METAL SPOONS AND ATTRACTORS
fter the turn of the 20th Century, internal combustion engines were being developed that could power small boats. A new type of fisherman was born; the commercial salmon troller. Some fishermen started developing their own metal spoons which led to several patents, opened a new market for existing metal fabricators, and inspired entrepreneurs to start new businesses specifically for making and selling metal fishing spoons. The early salmon derbies were won by fishermen using commercial trolling spoons, and this prompted another new group of entrepreneurs to start making metal lures for sportfishermen. This volume documents these lures, and the men who invented and made them. B&W photos of lures, patents, packaging and advertising. Paperback 8.5" x 11". 198 pages, 297 illustrations, 98 patents. 2nd edition 2014. Currently out of stock.
PRE-WWII PLUGS AND SINKERS
In the early 1930s, salmong fishing with bass plugs modified with stronger hooks led to new businesses starting up to make plugs specifically for salmon fishing. This book covers 53 salmon plug makers and 34 sinker makers that were in business prior to WWII. It includes representative plug models with sizes and colors as well as a short history on the maker and company. It has the same type of information on vintage sinkers and diving plane sinkers. This book is mostly black and white with some color plates that show many of the plug colors used before WWII for a reference. The colors identified under the plugs can be referenced back to the color plates. Paperback 8.5" x 11". 190 pages, 265 photos and illustrations, and 80 patents (36 patents for plugs and 44 for sinkers). First edition 2015.

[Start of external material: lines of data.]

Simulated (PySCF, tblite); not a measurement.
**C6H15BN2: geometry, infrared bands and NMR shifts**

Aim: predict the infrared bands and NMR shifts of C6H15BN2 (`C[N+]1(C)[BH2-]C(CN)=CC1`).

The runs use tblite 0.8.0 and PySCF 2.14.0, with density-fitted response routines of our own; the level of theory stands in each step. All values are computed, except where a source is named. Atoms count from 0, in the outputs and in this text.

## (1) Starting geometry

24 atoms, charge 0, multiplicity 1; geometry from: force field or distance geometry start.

POST WWII PLUGS, BAIT HOLDERS AND COHO FLIES
In 1942 The War Production Board directed conversion of industries from peacetime work to war needs. Tackle manufactures were shut down because they were deemed nonessential businesses, and the ones that used metal for making lures had to sell it to the government for scrap prices. Shortly after the defeat of Japan, tackle makers were allowed to go back into business. Some did and continued where they left off, but others embraced new materials and processes that were developed during the war. The post war boom also encouraged entrepreneurs to start up new tackle making businesses to compete with established companies. This book covers the history and identification of post-WWII West Coast salmon plugs, bait holders and Coho flies. Paperback 8.5" x 11". 235 pages, 551 photos and illustrations, 60 plug makers, 30 Coho fly makers, 13 bait helmet makers, 40 patents, 4 color plates showing common salmon plug and Coho fly colors. First edition 2016.